Ad firm falls short of Street expectations.
Focus Media (NASDAQ: FMCN, Stock Forum) posted earnings last week. Despite beating estimates, Wall Street isn't trusting its guidance issues "from the earthquake."
Total GAAP revenues grew 214.7% year-over-year to $161.6 million. GAAP net loss for the first quarter was $53.8 million or 42 cents per share (ADS) after a non-recurring loss of $79.3 million resulting from the restructuring. On a non-GAAP basis outside of restructuring and other items it recorded $44.8 million in net income with 34 cent non-GAAP earnings per share. First Call had estimates at $162 million in revenues and 33 cents per share.
This is probably not a huge shock when investors consider its business, but FNCM noted that the earthquake in Sichuan province is going to bring down some adjusted ad numbers.
It put next quarter revenues at $190 to $195 million and EPS at 40 to 41 cents per share on 133 million total average ADS. First Call has estimates of 46 cents per share on $201.9 million.

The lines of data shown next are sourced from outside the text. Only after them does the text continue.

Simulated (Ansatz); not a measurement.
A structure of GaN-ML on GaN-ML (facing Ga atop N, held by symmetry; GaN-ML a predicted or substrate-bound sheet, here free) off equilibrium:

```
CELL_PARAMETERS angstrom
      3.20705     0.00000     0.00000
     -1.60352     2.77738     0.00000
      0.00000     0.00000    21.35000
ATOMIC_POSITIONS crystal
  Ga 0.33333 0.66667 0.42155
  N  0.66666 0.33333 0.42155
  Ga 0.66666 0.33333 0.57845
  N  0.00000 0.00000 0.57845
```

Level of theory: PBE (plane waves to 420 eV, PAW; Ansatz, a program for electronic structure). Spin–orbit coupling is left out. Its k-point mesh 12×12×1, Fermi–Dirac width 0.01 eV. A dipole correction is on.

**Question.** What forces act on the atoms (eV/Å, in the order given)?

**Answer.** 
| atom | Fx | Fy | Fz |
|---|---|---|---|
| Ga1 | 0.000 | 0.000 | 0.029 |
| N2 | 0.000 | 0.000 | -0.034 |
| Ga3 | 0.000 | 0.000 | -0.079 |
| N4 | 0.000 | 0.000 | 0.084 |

The company revised revenue expectations to $820 million to $850 million, down from previous guidance of between $860 million to $890 million. Full year 2008 non-GAAP net income is now expected to be between $240 million and $260 million, or $1.76 to $1.91 per fully diluted ADS based on 136 million annual average total ADS outstanding, as down from the previous guidance of between $260 million and $280 million. First Call has estimates at $1.95 EPS on $882 million in revenues.
Because this ad company has a premium to it and because of the China syndrome, shareholders aren't likely to give the company any break at all over the earthquake being tied to the revenues.
The financial report took shares down 15% to just above $31. Until the company gets its story straight, that it about where it should trade.